CNCounty News

HUD seeks cross-agency approach to homelessness

Ronnie Kurtz, HUD assistant secretary for community planning and development, discusses housing policy Feb. 22 with county officials at the NACo Legislative Conference. Photo by Denny Henry

Key Takeaways

The U.S. Department of Housing and Urban Development (HUD) has shifted away from its previous Housing First model and moved toward prioritizing more transitional housing with wraparound services to tackle homelessness and promote “self-efficiency,” according to Ronnie Kurtz, HUD’s assistant secretary for community planning and development. 

“We are acutely aware that D.C. is not where the action happens, it happens in your local communities and in your counties,” Kurtz said Feb. 22 at a NACo Large Urban County Caucus (LUCC) meeting. 

“So, the quicker that we can get our funds out of headquarters and down to you all at the local level, the more quickly we can have an effective impact on what's going on there,” he said.

Partnership between counties and HUD is essential, as federal housing policy shapes the tools counties depend on to deliver results on the ground, from continuum of care funding to disaster recovery resources, said Los Angeles County, Calif. Supervisor Kathryn Barger.

“Across the nation, our counties are on the frontlines of addressing two deeply connected challenges, housing affordability and homelessness,” Barger said. “Every day, we are working to stabilize families, expand access to affordable housing and ensure that individuals experiencing homelessness can connect to services that they need. None of this work happens in isolation.”
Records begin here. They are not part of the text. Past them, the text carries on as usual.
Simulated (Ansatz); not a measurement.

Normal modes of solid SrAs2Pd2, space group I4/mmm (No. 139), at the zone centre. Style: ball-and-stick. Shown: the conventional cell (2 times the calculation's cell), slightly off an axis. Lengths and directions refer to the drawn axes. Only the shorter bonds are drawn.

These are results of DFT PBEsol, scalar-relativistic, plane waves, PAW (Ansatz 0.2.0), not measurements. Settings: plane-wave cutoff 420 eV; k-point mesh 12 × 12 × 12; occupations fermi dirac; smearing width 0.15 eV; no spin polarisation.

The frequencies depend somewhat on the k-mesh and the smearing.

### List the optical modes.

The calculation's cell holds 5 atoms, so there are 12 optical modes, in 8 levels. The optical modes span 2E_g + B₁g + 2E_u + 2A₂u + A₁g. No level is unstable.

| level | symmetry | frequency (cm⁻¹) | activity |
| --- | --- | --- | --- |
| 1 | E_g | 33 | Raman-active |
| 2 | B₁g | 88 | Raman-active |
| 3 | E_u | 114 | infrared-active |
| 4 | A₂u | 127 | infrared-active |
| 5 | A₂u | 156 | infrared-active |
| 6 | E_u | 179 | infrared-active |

In the aftermath of the Eaton and Palisades fires, HUD quickly provided resources to Los Angeles County, including activating Rapid Unsheltered Survivor Housing (RUSH) grants, Mega Waivers and the Emergency Solutions Grants program, Barger noted. The assistance allowed the county to deploy emergency housing vouchers and reutilize funds already allocated to it through other programs to address disaster issues as quickly as possible. 

It’s going to take cross collaboration to ensure the United States is “attacking [homelessness] from all directions,” Kurtz said, noting that HUD is working closely with the U.S. Department of Health and Human Services and the U.S. Department of Labor to streamline programming. HUD has also streamlined the environmental review process for Community Development Block Grant funding, so counties don’t have to go through the process again with HUD if it’s already been approved by another agency, according to Kurtz. 

“A lack of affordable housing is one driver of homelessness,” Kurtz said. “But mental health problems, substance abuse and lack of available job training are also drivers of that.”

A federal court preliminary injunction issued in December halted HUD’s new Continuum of Care program Notice of Funding Opportunities (NOFOs), pausing the department’s ability to cap funding for Permanent Supportive Housing. 

The NOFO changes would “prioritize competition among new mental health service providers that focus on drug addiction treatment and that hope to use federal programs not as a hammock, but as a trampoline back to self-sufficiency,” Kurtz said. 

“… I think this is a unique opportunity we have here in this country to increase the capacity to address the homelessness issue by increasing the amount of people who are going through the system and getting back to self-sufficiency and also increasing the amount of people who are providing the services.”